In the initial stages of the development of a wind farm, we perform an early screening of critical environmental aspects of the project to determine whether potential environmental issues exist that may require further detailed assessment.

Afterwards, environmental impact assessment studies are usually performed, where potential positive and negative environmental impacts analyzed. We study feasible alternatives to determine measures to prevent, minimize, mitigate or compensate adverse impacts and improve environmental performance.

For example, for projects that identify potential impacts to sensitive species, a specific risk assessment is performed to quantify risks and discuss potential options for mitigation.

In the North America, we engage with the United States Fish & Wildlife Service (USFWS), State wildlife agencies, and appropriate non-governmental organizations (NGOs) during the environmental impact assessment studies as part of the effort to collect information about threatened, endangered and sensitive species, migratory birds and other potential wildlife impacts.

Moreover, in some cases we conduct wetland assessments to predict and estimate the nature and extent of project-related impacts on hydrologic systems. The results of this assessment can be used to improve the project design layout.

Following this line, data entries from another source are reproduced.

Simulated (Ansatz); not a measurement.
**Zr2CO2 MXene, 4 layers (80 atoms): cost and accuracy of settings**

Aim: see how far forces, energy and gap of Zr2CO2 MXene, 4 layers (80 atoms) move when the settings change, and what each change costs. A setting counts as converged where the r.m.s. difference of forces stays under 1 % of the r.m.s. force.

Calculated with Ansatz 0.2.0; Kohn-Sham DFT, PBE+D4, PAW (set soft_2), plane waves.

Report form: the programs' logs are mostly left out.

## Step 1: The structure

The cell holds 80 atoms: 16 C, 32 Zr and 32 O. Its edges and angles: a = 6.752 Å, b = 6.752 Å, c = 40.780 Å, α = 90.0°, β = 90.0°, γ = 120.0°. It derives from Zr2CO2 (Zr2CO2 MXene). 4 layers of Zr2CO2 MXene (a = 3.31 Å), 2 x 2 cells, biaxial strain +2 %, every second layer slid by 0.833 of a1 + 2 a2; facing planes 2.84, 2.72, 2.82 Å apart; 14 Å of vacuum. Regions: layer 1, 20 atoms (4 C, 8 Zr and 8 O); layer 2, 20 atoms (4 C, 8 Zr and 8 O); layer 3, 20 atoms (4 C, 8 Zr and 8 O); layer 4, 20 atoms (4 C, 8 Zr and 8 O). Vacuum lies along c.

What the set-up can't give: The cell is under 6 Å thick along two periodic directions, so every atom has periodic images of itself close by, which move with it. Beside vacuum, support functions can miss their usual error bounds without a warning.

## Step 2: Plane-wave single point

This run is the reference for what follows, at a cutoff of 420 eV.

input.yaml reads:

At the Timber Road II wind farm installed in 2011, due to the potential disturbance to rare mussel species, in an effort to prevent any sedimentation to Blue Creek in Ohio and the adjacent floodplain, we took additional measures to the current requirements in an effort to further reduce impacts to biodiversity.

Finally, cultural and historic assessments are performed, that include research of pertinent historic records and cultural resource databases. In addition, in some projects we also consult local representatives with an interest in historic preservation regarding cultural resources that may be impacted by the project. These consulted parties may have unique knowledge of cultural resources in the project area and vicinity that could otherwise be overlooked. The results of the research and consultation are used to aid in modifying the project design layout, where practicable.